Next / Previous / Contents / TCC Help System / NM Tech homepage

6. Design notes

Before we examine the actual noteweb script, a few comments on data structures and algorithms are in order.

Because of the need for navigational links between pages, we can't just go out and find monthly XML files and immediately convert them to HTML. Each monthly page must have Next and Previous navigational links. So, when we build a monthly page, we need to know which month (if any) was the previous one in sequence, and which is the next in sequence. There is no guarantee that every month has a valid input file. There might even be years with no valid input files.

Therefore, the first thing we have to do is read all the XML files, rendering each one into a birdnotes.BirdNoteSet instance. Then we can work through these instances, converting each to an HTML page in the same subdirectory where we found the XML input file. (Note that keeping all these BirdNoteSet instances around may eat up a lot of memory. If that is ever a problem, we'll just have to make two passes: once to see which files are valid, and another pass to render them, so that we don't have to keep the entire data set in memory at once.)

We must also generate the index page, with a table of links to all the months. Each row in this table contains all the months of that year. There is, however, no guarantee that years are contiguous. We just look to see what year directories are present, and that determines the set of table rows.

The above conditions suggest a data structure made from instances of three classes:

  1. One YearCollection instance contains everything we need to build the index page.

    Because this instance contains all the input data, it can figure out which months are the Previous and Next navigational links for a given month.

  2. The YearCollection instance is a container for YearRow instances, one for each year for which there is an input data directory.

    Each YearRow instance has all the information needed to build one row of the index table.

  3. Each YearRow instance is a container for up to twelve MonthCell instances.

    Each MonthCell instance has all the information about one month for which there is an input XML file, and has everything needed to build the monthly HTML page.

6.1. Discarded approaches

The first cut at an overall data structure was a list named yearList containing YearRow instances. Each YearRow would be a container for BirdNoteSet instances, one per valid month.

However, there are certain things we need to know about the months, such as the month number (e.g., '04'). So the MonthCell class was invented, with an instance holding one BirdNoteSet and ancillary information such as the month number and the file name of the month page. Each YearRow would then be a container for MonthCell instances, one per valid month.

The next problem was connecting up the navigation links between month pages. Clearly, when rendering a month page, we must know the URL of the Previous month page (if any) and the Next month page (if any). However, how does the MonthCell instance know these URLs? Three approaches were considered:

  • Let the MonthCell class have attributes that hold the previous/next links; initialize them to None.

    Then, after all the MonthCell instances are created, make a serial pass through them and link them up into a bidirectional linked list.

    Finally, render each MonthCell into HTML in any old order, using the stored previous/next attributes to set up its navigation.

    The aesthetic objection to this approach was that the MonthCell objects depend on an external mechanism to set up their linking. Logically, the information required to find a month's neighbors should reside at a higher organizational level.

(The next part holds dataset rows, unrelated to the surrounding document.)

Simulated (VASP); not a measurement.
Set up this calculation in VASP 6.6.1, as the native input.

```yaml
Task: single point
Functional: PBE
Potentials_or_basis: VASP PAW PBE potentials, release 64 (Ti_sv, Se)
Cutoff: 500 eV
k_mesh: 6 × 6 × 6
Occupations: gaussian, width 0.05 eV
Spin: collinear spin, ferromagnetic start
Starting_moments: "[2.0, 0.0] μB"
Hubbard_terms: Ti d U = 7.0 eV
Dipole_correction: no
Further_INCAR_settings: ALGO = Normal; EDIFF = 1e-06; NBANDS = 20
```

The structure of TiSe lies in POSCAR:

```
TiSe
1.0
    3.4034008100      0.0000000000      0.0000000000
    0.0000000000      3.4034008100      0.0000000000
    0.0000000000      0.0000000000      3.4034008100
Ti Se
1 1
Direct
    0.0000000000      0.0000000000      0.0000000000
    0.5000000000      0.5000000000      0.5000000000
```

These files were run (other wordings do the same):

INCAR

  • Define a global function called something like neighbors() that finds the previous/next neighbors, given a year and month. This function would walk through the yearList, starting at the given month, and working backwards and forwards to find the nearest neighbors.

    The objection to this approach is that the yearList must then be global, or be passed around through many levels.

  • At this point, the author felt that a third class was called for: YearCollection, which manages the overall sequence of years and months.

    • It can traverse the years in reverse chronological order to build the index table with the most recent years first.

    • It is the obvious place for logic that can find the neighbors of any month.